Towards Trustworthy Multimodal Recommendation

Recent advances in multimodal recommendation have demonstrated the effectiveness of incorporating visual and textual content into collaborative filtering. However, real-world deployments raise an increasingly important yet underexplored issue: trustworthiness. On modern e-commerce platforms, multimodal content can be misleading or unreliable (e.g., visually inconsistent product images or click-bait titles), injecting untrustworthy signals into multimodal representations and making existing recommenders brittle under modality corruption. In this work, we take a step towards trustworthy multimodal recommendation from both a method and an analysis perspective. First, we propose a plug-and-play modality-level rectification component that mitigates untrustworthy modality features by learning soft correspondences between items and multimodal features. Using lightweight projections and Sinkhorn-based soft matching, the rectification suppresses mismatched modality signals while preserving semantic consistency, and can be integrated into existing multimodal recommenders without architectural modifications. Second, we present two practical insights on interaction-level trustworthiness under noisy collaborative signals: (i) training-set pseudo interactions can help or hurt performance under noise depending on prior-signal alignment; and (ii) propagation-graph pseudo edges can also help or hurt robustness, as message passing may amplify misalignment. Extensive experiments on multiple datasets and backbones under varying corruption levels demonstrate improved robustness from modality rectification and validate the above interaction-level observations.

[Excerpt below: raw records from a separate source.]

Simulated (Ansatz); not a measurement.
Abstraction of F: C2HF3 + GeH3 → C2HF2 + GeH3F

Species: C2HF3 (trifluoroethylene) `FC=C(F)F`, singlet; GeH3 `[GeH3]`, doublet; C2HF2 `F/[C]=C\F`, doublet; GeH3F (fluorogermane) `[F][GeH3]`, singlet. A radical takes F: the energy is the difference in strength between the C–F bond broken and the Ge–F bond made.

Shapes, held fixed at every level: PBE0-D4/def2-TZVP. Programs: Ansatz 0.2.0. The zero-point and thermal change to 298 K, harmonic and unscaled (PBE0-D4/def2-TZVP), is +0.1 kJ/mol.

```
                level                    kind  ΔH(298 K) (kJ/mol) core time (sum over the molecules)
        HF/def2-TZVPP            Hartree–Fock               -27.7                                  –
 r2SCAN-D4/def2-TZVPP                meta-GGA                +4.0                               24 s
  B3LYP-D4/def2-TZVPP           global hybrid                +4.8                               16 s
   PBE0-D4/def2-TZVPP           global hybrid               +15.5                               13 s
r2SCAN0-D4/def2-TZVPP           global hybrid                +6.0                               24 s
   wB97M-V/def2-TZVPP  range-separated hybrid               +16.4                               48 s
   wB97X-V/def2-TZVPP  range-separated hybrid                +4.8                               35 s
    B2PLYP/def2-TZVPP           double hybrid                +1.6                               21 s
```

翻译：近年来，多模态推荐领域的研究进展表明，将视觉与文本内容融入协同过滤能有效提升推荐性能。然而，实际部署中一个日益重要却尚未被充分探讨的问题逐渐凸显：可信性。在现代电子商务平台上，多模态内容可能具有误导性或不可靠性（例如视觉不一致的商品图片或点击诱饵式标题），这些不可信信号会注入多模态表征中，导致现有推荐系统在模态受损时表现脆弱。本研究从方法与分析两个角度出发，向可信多模态推荐迈进一步。首先，我们提出一种即插即用的模态级校正组件，通过学习商品与多模态特征间的软对应关系来缓解不可信的模态特征。该校正模块通过轻量级投影与基于Sinkhorn的软匹配技术，在保持语义一致性的同时抑制不匹配的模态信号，且无需修改现有多模态推荐器的架构即可直接集成。其次，我们针对噪声协同信号下的交互级可信性提出两项实践洞见：（一）训练集伪交互在噪声环境下可能提升或损害性能，其效果取决于先验信号的对齐程度；（二）传播图伪边同样可能增强或削弱鲁棒性，因为消息传递可能放大未对齐效应。在不同污染等级下对多个数据集与骨干模型进行的广泛实验表明，模态校正能显著提升系统鲁棒性，并验证了上述交互层面的观察结论。